The Princess Bride, William Goldman, Harcourt Books
When I opened the package from Rachel after our hiatus and saw the cover of the book she had sent me, I was practically giddy. Normally, when it comes to books that became movies, even if the movie has been long out before I read the book, I am anti-movie-poster-as-book-cover. As much as I love Jennifer Lawrence, when I get around to buying the paper-and-ink version of The Hunger Games (right now I only have it on my Kindle), I will hunt down a version that doesn’t have her on it. But in this case, it didn’t matter. Because The Princess Bride is my FAVORITE MOVIE EVER. All caps is totally necessary to describe my love for this movie. I can quote practically the whole thing. When I don’t know what to watch, I watch The Princess Bride. If it’s on TV, you can bet I’m stopping on that channel. When someone haphazardly throws out a “I’ve never seen it before,” I insist they watch it with me. Westley (Cary Elwes in his prime) was my first love, and, should I ever have a boy child, Westley is in high consideration for his name. I idolized Robin Wright for years because of Buttercup. So needless to say, seeing them on the cover of the book when I opened up that little brown box was more than enough to make me smile.

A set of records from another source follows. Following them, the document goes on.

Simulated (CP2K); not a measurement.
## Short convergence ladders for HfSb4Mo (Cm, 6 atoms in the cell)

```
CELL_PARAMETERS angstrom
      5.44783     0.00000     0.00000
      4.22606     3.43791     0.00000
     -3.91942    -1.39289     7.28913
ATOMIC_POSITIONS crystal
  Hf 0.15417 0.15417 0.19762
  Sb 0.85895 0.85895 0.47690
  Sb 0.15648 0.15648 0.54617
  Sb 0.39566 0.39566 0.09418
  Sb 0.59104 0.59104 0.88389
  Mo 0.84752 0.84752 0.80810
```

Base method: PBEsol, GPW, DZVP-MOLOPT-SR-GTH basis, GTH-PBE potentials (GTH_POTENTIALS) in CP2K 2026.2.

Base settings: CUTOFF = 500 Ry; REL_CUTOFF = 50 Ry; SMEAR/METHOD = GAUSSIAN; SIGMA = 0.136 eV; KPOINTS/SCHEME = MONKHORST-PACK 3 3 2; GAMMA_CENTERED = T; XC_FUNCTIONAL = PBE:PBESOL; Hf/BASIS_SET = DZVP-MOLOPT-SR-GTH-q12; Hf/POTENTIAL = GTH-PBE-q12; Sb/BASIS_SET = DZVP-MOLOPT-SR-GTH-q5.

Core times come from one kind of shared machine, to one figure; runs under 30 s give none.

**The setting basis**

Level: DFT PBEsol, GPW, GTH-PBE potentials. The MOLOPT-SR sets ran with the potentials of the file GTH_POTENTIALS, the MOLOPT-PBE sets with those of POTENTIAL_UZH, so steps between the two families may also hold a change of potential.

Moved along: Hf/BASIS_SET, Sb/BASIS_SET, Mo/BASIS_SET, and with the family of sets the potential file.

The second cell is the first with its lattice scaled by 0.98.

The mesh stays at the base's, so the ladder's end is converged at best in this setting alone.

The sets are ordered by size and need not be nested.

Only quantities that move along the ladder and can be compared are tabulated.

With all of my great love for the movie, however, I had never actually read the book. In her note, Rachel said the movie was very faithful to the book, and I agree with that. Usually I try to keep the book-to-movie comparisons to a minimum, so I can enjoy the movie as much as possible, even if to do so I have to think of it as a separate entity from the books. That being said, I hate when I watch a movie of a book and all of my favorite dialogue doesn’t end up in the movie. In this situation, it’s in the reverse, but nevertheless, I enjoyed all of my favorite lines just as much in paper and ink as I did on film. Westley was as charming as ever, Vizzini possibly even nuttier, and Fezzik and Inigo just as lovable, if not more so. I will say, though, some of the negative criticism I had heard about the book (that probably was part of the reason I had never read it before) was true – of all of the characters, Buttercup was a little less likable for me in the book. She redeems herself more for me toward the end, but in the first 2/3 of the book or so, I felt like she didn’t love Westley as much as I wanted her to after seeing her character in the movie. In the movie, her decision after the fire swamp (trying to avoid spoilers for the crazies who haven’t read the book nor seen the movie) seems motivated by her love for Westley and her desire to save him, whereas in the book, she seems a lot more selfish, and doesn’t realize just how good she had it until much later. All that being said, I still really enjoyed the book. It’s a quick, fun read that really is “all the good parts.” The way Goldman makes use of the frame narrative structure, all of the parentheticals, and the whole S. Morgenstern persona in general kept the book from taking itself too seriously, and made me smile the same way the movie did.